How to get the partial data for our dataset

JCbette commented 2 weeks ago

Thank you so much for your excellent work, I just had a quick question about selecting partial data from another dataset. I noticed that some methods randomly sample the dataset while keeping the category distribution similar to the original dataset. How do you realize that process? Thanks again for your reply.

Haru-zt commented 1 week ago

I randomly selected a dataset and then repeated the selection 100,000 times to find the one with the smallest standard deviation from the dataset's distribution.

---Original--- From: @.> Date: Fri, Oct 11, 2024 15:26 PM To: @.>; Cc: @.***>; Subject: [Haru-zt/DDPLS] How to get the partial data for our dataset (Issue#1)

Thank you so much for your excellent work, I just had a quick question about selecting partial data from another dataset. I noticed that some methods randomly sample the dataset while keeping the category distribution similar to the original dataset. How do you realize that process? Thanks again for your reply.
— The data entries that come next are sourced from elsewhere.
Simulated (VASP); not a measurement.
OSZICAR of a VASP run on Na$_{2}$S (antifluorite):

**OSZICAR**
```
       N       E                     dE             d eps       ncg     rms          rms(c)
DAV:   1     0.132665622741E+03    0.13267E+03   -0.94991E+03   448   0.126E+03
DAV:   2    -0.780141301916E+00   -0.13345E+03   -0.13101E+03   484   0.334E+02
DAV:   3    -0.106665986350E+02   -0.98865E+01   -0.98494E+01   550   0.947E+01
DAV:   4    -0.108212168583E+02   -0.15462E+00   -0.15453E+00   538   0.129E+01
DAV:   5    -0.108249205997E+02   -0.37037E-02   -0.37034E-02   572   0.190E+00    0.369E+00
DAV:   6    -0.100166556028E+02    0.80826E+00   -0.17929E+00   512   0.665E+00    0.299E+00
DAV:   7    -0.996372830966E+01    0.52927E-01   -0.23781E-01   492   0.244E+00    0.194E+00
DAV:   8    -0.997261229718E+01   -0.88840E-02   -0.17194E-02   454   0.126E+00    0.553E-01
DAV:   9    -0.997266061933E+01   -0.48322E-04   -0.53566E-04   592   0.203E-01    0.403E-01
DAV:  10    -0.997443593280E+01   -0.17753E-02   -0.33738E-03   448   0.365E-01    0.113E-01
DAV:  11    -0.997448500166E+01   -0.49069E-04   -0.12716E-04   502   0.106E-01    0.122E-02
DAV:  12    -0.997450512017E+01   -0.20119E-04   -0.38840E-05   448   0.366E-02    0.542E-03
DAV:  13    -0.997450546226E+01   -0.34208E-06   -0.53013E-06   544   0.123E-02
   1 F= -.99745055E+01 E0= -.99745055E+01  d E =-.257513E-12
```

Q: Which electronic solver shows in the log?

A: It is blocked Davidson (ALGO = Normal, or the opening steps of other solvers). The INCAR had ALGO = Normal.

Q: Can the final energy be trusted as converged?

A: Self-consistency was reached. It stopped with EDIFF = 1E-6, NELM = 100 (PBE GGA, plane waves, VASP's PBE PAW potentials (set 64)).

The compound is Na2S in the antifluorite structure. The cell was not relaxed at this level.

— Reply to this email directly, view it on GitHub, or unsubscribe. You are receiving this because you are subscribed to this thread.Message ID: @.***>

JCbette commented 1 week ago

Thank you for your reply, we are very interested in your work and would like to follow your work, we would like to use your model on our own dataset. Is it convenient to provide your code to filter the dataset? Thank you so much!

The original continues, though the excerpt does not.